The problem is, of course, i don’t know why it’s faster. All these calls should have been optimized away and it more perplexing that just getting the method calls outside the loop failed. I suspect the two are connected somehow, but i haven’t looked at how or why yet.
I’ll look at the sources more closely and try to make sense of some assembly dumps, but if you have any idea what is happening, please drop me a line on Mastodon.
Edit 1:
I had some help figuring out why the error happens if the as_
methods are called outside the loop. And when i say “had some help” i mean that it was explained to me:
(source)
So the following works just fine.
fn copy_with_read_write(source_path: &PathBuf, target_path: &PathBuf, blocksize: usize) {
let source = OpenOptions::new().read(true).open(source_path).unwrap();
let target = OpenOptions::new()
.write(true)
.truncate(true)
.create(true)
.open(target_path)
.unwrap();
let mut buf = Vec::with_capacity(blocksize);
let ptr = buf.as_mut_ptr();
let src = source.as_raw_fd();
let trgt = target.as_raw_fd();
unsafe {
libc::posix_fadvise64(src, 0, 0, POSIX_FADV_SEQUENTIAL);
}
let mut last_read = -1;
while last_read != 0 {
last_read = unsafe { read(src, ptr, blocksize) };
unsafe {
write(trgt, ptr, last_read as size_t);
};
}
}
Edit 2:
I sort-of-solved the performance “problem”. It’s not real, it was just larger variance than i expected. I did assembly dumps with the as_
methods in the loop and outside, and they are identical, down to the last instruction. So there is no difference apart from something messing up my measurements. It was pretty close to begin with.
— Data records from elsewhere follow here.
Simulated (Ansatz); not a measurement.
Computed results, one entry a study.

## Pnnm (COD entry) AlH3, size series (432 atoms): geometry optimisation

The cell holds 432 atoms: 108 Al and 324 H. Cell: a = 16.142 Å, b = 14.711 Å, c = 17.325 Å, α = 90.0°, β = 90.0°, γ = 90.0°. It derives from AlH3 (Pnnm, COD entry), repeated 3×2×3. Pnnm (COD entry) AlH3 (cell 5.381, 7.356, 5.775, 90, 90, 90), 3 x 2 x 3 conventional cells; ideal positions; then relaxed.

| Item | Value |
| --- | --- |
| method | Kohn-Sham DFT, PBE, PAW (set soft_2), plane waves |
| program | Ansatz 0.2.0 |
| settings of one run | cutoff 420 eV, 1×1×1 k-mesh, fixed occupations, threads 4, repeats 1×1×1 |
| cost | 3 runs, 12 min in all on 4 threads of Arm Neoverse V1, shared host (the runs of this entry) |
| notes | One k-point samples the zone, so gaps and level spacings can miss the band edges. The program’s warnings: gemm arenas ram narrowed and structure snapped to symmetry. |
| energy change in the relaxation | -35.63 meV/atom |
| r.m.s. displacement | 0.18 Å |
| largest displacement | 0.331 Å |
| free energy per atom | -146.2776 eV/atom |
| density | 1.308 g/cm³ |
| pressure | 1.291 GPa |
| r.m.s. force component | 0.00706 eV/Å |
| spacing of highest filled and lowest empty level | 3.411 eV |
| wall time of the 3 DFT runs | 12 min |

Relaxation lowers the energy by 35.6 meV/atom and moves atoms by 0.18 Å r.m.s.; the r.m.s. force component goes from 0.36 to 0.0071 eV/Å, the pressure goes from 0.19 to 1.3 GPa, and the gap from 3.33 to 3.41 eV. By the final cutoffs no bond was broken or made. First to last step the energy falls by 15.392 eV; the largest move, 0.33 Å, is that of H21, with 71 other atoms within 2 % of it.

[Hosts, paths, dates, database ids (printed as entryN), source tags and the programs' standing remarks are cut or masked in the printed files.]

Here is the final version of the sync copy method. When you watch the next video, you’ll know why it looks like the way it does. Or, you saw the video and got to this post to figure out why it looks like this, so hey, welcome, thanks for watching :)
pub fn copy_with_read_write(source_path: &PathBuf, target_path: &PathBuf, blocksize: usize) {
let source = OpenOptions::new().read(true).open(source_path).unwrap();
let target = OpenOptions::new()
.write(true)
.truncate(true)
.create(true)
.open(target_path)
.unwrap();
let mut buffer = Vec::with_capacity(blocksize);
// We must keep the originals in scope so they don't get dropped and the references
// become dangling, hence these three variables.
let source = source.as_raw_fd();
let target = target.as_raw_fd();
let buffer = buffer.as_mut_ptr();
unsafe {
libc::posix_fadvise64(source, 0, 0, POSIX_FADV_SEQUENTIAL);
}
let mut last_read = -1;
while last_read != 0 {
last_read = unsafe { read(source, buffer, blocksize) };
unsafe {
write(target, buffer, last_read as size_t);
};
}
}